Columbia’s First Excavation in Greece Focuses on a Sanctuary of Poseidon

By
Eve Glasberg
August 29, 2017

Boeotia, in central Greece, is a region of mythological imagination and historical significance. Already one of the most important Greek kingdoms in the age of the Mycenaeans, circa 1600-1100 B.C., it is the birthplace of Hesiod, Pindar and Plutarch and the setting for Sophocles’ tragedies Antigone and Oedipus. The region’s chariot races were once celebrated in verse by its local poets.

“Boeotia can certainly compete and at times even surpass Athens in terms of contributions to Western civilization,” said Ioannis Mylonopoulos, an associate professor of art history and archaeology at Columbia. “It has an interesting presence in literary sources, but as for its archaeology, there was a blank.”

Mylonopoulos is bringing Boeotia’s buried history to light. He is focusing on the remains of the city of Onchestos, whose archaeological centerpiece is a major sanctuary devoted to Poseidon, the Greek god of the sea, earthquakes and horses. Homer mentioned the city in his catalogue of ships in the Iliad. Yet for all its cultural importance, Onchestos had never been the subject of a major excavation.

Since 2014, Mylonopoulos has led the Onchestos Excavation Project—the first dig in Greece by Columbia researchers. He and his students work in two distinct areas slightly less than a mile apart and divided by the Greek National Highway, an artery from Athens. “We are absolutely convinced that they are connected,” Mylonopoulos said of the areas.

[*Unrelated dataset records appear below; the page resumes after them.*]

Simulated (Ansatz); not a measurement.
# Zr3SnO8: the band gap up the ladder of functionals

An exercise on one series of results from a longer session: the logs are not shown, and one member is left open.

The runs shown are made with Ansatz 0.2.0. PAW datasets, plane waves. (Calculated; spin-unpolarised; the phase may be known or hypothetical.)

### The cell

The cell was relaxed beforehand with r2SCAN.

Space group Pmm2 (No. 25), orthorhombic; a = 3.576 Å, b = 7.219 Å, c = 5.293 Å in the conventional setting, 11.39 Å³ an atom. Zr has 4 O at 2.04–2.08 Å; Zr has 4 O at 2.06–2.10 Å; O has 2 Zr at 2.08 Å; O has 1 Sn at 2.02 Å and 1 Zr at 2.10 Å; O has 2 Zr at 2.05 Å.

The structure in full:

He first became interested in the site in 1996, when a speaker at a classical art and archaeology conference mentioned it. Mylonopoulos was then in the midst of writing his dissertation on the sacred sites of Poseidon in the Peloponnese, a peninsula in southern Greece.

“It never left my mind, and I thought at the time this might be an interesting project if I ever finished my Ph.D.,” Mylonopoulos said. “I believed it would be hard to realize that kind of dream.” After joining Columbia in 2008, “I thought, ‘Now’s the time.’”

While his idea was met with enthusiasm and excitement in the Department of Art History and Archaeology, Greek cultural laws on who can acquire a permit to excavate are complicated. It certainly helped that Mylonopoulos is Greek and that he could run the expedition under the auspices of the Archeological Society of Athens. After much effort and paperwork, the Greek Ministry of Culture approved his proposal in 2013, and digging began the next summer.

“This summer marks 21 years since I started this journey,” Mylonopoulos said. “But as I always tell my students, ‘Be stubborn, be obsessive about specific things you are convinced about, and then try to realize them.’”

Mylonopoulos believes that Onchestos was quite large, comparable in size to better-known Greek archaeological sites such as Delphi or Olympia (both of which are UNESCO World Heritage sites). Evidence exists of the sanctuary’s prosperity from the 6th to the 3rd centuries B.C., when a major religious festival with athletic competitions was held there. Poems by Pindar refer to the “celebrated victories with swift-footed horses” at Onchestos. “We have to suppose that he visited the sanctuary,” Mylonopoulos said. “You can imagine Pindar having in his mind a very clear understanding of his own corporeal experience of it.” In the 4th century, Philip II of Macedon—the father of Alexander the Great—made the sanctuary into the religious and political center of the Boeotian federation, the United Cities of Boeotia.

So far, Mylonopoulos and his team have focused on what is presumed to be a meeting hall and its 4th-century B.C. annex. The annex may have been a storage area for votive offerings to the sanctuary, judging by numerous portable metal finds, such as a ritually bent sword inscribed with an abbreviation of the Greek word hieron, which means sacred or dedicated (to the god).

Most tantalizing is the discovery of a substantial round area whose purpose is unknown. Based on the finds—Ionic columns and capitals—Mylonopoulos suspects that the edifice was a structure whose function remains a mystery; no other buildings of such form and magnitude exist in Greece.

The excavation has also yielded a rich array of vases, jewelry, weapons, pottery, ceramics and countless bronze objects, including coins, and many architectural elements.

“After only four seasons of excavation, the questions are still far more numerous than the answers, but we can securely state that the site was one of the major sanctuaries of central Greece,” said Mylonopoulos. “This archaeological dig will not be completed in my time. I expect that it will be ongoing with my successor, and perhaps the successor of my successor, at Columbia.”